Last modified: 2010-05-15 15:28:10 UTC
there is no limit currently to the number of pages that can be in a category. There is also no limit to how big the category page itself is. this leads to attempts to list thousands of articles on one page. I want to suggest that it be possible to use the first letter of the article title as a variable. So it would be possible to edit the template and change it from [[Category:XYZ]] to [[Category:XYZ: {{VARIABLE_CONTAINING_FIRST_LETTER_OF_TITLE}}]] This will separate the category by first letter... alternately this could be extended to first 2 letters.... all that is required is to create the variable. The choice of first letter or first few letters may be arbitrary but this could be seen as a temporary fix until some other solution can be found (perhaps until category pages can be rendered better?) The advantage is that only the templates need to be changed once the variable is available.

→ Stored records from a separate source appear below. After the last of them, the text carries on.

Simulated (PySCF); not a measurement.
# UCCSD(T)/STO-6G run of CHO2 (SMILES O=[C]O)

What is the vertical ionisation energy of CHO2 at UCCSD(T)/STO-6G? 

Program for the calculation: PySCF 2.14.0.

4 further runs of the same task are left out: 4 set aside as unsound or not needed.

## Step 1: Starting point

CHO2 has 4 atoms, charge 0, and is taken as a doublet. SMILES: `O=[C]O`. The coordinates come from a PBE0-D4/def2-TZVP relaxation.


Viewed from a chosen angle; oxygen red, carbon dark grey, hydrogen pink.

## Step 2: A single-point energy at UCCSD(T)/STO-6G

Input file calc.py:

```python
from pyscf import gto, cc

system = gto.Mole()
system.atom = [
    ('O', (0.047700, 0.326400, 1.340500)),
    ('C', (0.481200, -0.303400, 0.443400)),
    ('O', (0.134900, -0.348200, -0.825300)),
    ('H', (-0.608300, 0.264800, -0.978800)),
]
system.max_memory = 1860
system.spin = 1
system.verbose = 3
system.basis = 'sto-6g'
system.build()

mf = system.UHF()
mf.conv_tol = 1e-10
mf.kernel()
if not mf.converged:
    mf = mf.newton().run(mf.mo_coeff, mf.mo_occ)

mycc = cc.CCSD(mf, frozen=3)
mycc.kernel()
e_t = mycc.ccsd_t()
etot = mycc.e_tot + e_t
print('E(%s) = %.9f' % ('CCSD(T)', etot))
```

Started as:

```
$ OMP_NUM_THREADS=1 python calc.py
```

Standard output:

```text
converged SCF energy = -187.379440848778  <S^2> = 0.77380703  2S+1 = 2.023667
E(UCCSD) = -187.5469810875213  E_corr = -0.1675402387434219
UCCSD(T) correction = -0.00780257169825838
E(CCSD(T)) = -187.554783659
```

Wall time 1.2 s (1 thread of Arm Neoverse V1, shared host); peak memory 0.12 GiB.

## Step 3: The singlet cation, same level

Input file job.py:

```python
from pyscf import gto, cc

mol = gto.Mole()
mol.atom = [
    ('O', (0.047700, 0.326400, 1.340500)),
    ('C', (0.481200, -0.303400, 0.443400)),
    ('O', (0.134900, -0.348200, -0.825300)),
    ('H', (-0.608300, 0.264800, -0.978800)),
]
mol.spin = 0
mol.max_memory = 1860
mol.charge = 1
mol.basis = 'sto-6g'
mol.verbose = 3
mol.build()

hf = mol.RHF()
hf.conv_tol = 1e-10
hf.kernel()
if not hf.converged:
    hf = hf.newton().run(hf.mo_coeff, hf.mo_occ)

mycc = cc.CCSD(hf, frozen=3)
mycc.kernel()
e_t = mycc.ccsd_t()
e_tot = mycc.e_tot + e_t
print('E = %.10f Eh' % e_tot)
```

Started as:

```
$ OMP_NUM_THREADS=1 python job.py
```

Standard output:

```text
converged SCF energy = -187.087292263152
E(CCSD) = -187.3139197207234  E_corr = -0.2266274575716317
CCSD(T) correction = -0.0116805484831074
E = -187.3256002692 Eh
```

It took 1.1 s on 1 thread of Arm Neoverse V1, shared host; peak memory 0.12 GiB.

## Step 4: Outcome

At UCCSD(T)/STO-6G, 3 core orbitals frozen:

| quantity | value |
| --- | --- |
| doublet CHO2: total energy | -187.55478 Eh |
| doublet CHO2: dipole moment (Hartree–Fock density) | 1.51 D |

This resulted from some discussion of how to handle large categories (which are typically used from within templates). Largest categories in some big wikis are: en | Disambiguation | 16338 | | GFDL_images | 13884 | | Public_domain_images | 8181 | | People_stubs | 6983 | | Geography_stubs | 4771 | de | Mann | 22669 | | Begriffsklärung | 12601 | | GFDL-Bild | 5913 | | Deutscher | 5047 | | Frau | 3632 | | Autor | 3442 | fr | Wikipédia:ébauche | 11090 | | Homonymie | 4183 | | Années | 2759 | (from use jawiki; select cl_to, count(*) as c from categorylinks group by cl_to order by c desc limit 10;) In addition, in conjunction with other load, this query took over 140 seconds on Ariel: SELECT DISTINCT cur_title,cur_namespace,cl_sortkey FROMcur,categorylinks WHERE cl_to='Disambiguation' and cl_from=cur_id ORDER (truncated) The de Mann query took over 160 seconds. It's typically less than this in run time but it should be switched to run on slaves, ideally before the contemplated switch to suda as master. LIMIT in this case may be ineffective if the order by isn't in the order of the index fields being used in the where.
The proposed variable won't be sufficient. Assuming first letter reduces the size to 1/10th the current size, a 22,000 entry category will be reduced to an uncomforably large 2,200 entry category. de has a category "mann" for all men. Commons has a category for GFDL images, likely to contain half or more of all images on that site and perhaps more than half of all images on all projects. For this reason, we need some better approach to large categories. As a partial solution, variables for the first letter, 2 letters, 3 letters, 4 letters and so on to 9 letters should help. Assuming only 500,000 GFDL images on Commons and use of these categories the first 4-5 letters would take it to a tolerable range of members but it's good to be prepared with the rest...:) Not an ideal solution: better approaches are welcome. Restructuring the schema in MediaWiki 1.5 will help but probably not enough long term because the cur and category tables are frequently edited, disabling the query cache (not database page cache) for those tables. One approach might be to have reporting copies of categories and cur updated periodically and report from them. Since the query cache will then work for a while, total load would be reduced. Allpages subpages would also benefit from this reporting table approach for cur. For those unfamiliar with it, the MySQL query cache does an exact string comparison on a query and if that query has happened recently enough to be in cache, the cached result is returned, instead of executing the query normally. All cached results for a query are flushed whenever any table used in the query is changed.
This is now substantially improved in MediaWiki 1.4 beta 5. Not closing yet because there are still cases where these pages take a long time and I'm observing the change to drop the cur_namespace index to see if that assists.
Reassigning to jamesday as he is monitoring the issue :)
Bumping this. I know cur is long since gone, so is this as big of a problem with the current schema?
(In reply to comment #5) > Bumping this. I know cur is long since gone, so is this as big of a problem > with the current schema? Categories are only listed 200 pages at a time, so this bug presumably isn't a problem any more. (Though of course there are still many problems with large categories in general).
This was long ago fixed by paginating category pages, AFAICT.